Life coaching clients often come to me to talk about how to create happy relationships.
In almost all of our long-term relationships (whether with partners, friends, family members or colleagues), our feelings can wax and wane. Even when we are deeply connected to another person, we can lose touch momentarily and when we’re not paying attention, greater divides can appear.
Our brain’s negativity bias makes it easier to pay attention to the things that aren’t right in a relationship so we need to work harder to notice the positives.
A psychologist friend of mine once suggested that the single factor that defines a good relationship from one that’s less likely to last the distance is the ability we have to turn toward one another when things are difficult.

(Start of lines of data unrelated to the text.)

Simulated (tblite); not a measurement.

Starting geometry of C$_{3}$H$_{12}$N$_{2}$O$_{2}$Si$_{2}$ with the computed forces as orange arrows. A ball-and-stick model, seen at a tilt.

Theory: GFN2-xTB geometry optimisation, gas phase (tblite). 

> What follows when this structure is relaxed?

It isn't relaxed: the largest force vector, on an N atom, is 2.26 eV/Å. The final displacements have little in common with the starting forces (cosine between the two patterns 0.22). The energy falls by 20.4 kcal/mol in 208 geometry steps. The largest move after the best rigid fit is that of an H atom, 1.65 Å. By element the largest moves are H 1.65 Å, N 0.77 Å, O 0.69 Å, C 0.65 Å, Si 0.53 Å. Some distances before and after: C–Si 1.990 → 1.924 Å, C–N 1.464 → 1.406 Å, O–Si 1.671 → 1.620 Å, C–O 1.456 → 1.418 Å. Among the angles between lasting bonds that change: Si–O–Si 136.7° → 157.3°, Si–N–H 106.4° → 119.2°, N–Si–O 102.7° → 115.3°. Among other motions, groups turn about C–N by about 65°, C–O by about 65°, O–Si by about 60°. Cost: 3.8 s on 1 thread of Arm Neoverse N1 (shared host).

Over my own 36-year-long partner relationship, this is the advice I’ve found most helpful. There are many ways we can do this – I thought I’d share a few that have helped me most over those years.
1. Communicate openly
If you have a sensitive issue to discuss, choose a time to have the conversation when you’re not tired or under the influence of alcohol and plan ahead by thinking about what you really want to say. Some people worry that an open and truthful communication may cause hurt or create conflict but when we withdraw or make passive digs at someone, we often do more harm than communicating openly. Even when it’s uncomfortable, a direct and thoughtful conversation is the most helpful way to rebuild connection and create a happy relationship.
Ask the other person if it’s a good time to talk and then state your concerns, your needs or your boundaries in a considerate way. Express your feelings without attacking or blaming.
Avoid making ‘always’ or ‘never’ statements and keep away from labelling them in any way. Do your best to be concise and clear in your communication and try to remain considerate and kind.
Explain how you’re feeling and make a request for how you’d like things to be different.
For example:
I feel hurt when you speak to me with a frustrated tone. I’d find it helpful if you could communicate with me openly when you’re feeling tired or irritable so I can give you some space during those times.
2. Apologise early to create a happy relationship
If you’ve behaved in a way you regret or said something hurtful, don’t leave it too long to say sorry. Make sure your apology is sincere and avoid adding ‘but’ at the end of it. It’s tempting to apportion blame but a genuine apology means simply acknowledging the part you played without expecting anything in return.
It takes self-discipline to do this but letting go of who’s right and who’s wrong can build a lot of goodwill and move you in the direction of a happier relationship.
3. Accept the offer of repair
When someone extends an olive branch (even if it’s done clumsily or in a way that doesn’t meet your ‘apology’ standards), acknowledge the offer and do your best to forgive.
This doesn’t mean you agree with all aspects of the other person’s behaviour or that you won’t need a follow-up conversation about how such a situation might be handled differently in the future. When you acknowledge that your partner has moved in your direction, you are rebuilding trust and connection.
4. Make room for your differences
Very often, we attract people into our lives because of our differences but as time goes on, we can find those same qualities irritating. Instead of trying to change a partner or friend, remember what it was that attracted you to them in the first place.
Do your best to understand and accept different perspectives or behaviours. Use your strength of curiosity to find out more when you have a difference of opinion, by asking, for example, “Can you tell me why you think that way?”
If you find that your opinions differ dramatically and the topic isn’t critical to a happy relationship, remind yourself that it’s ok to respectfully disagree.
5. Remember the good in your relationships
When we feel less connected to someone we love, it’s common to notice all of the characteristics or habits we find irritating in them. Look again and find the things you love and acknowledge those things openly with them.
Make a habit of noticing three things you love about your partner (or friend) every day.
6. Discover new experiences
Some people find that one of the contributing factors to the breakdown in connection is becoming bored with the relationship and one another.
Brain researchers have found that ‘novelty’ (or in other words, doing things that are new and interesting) is one of the most effective ways of maintaining a happy relationship.
Revisit some of the shared interests from the early days of your relationship and set up a monthly outing where you take it in turns to organise an activity that both of you will enjoy.
7. Know when to let go
Not all relationships are destined to last a lifetime. A good way to determine if a relationship has run its course is to weigh up how you feel after most interactions. Are you energised or depleted? Inspired or drained? Do you feel seen or misunderstood?
Give yourself permission to move on if a friendship or partner relationship has run its course.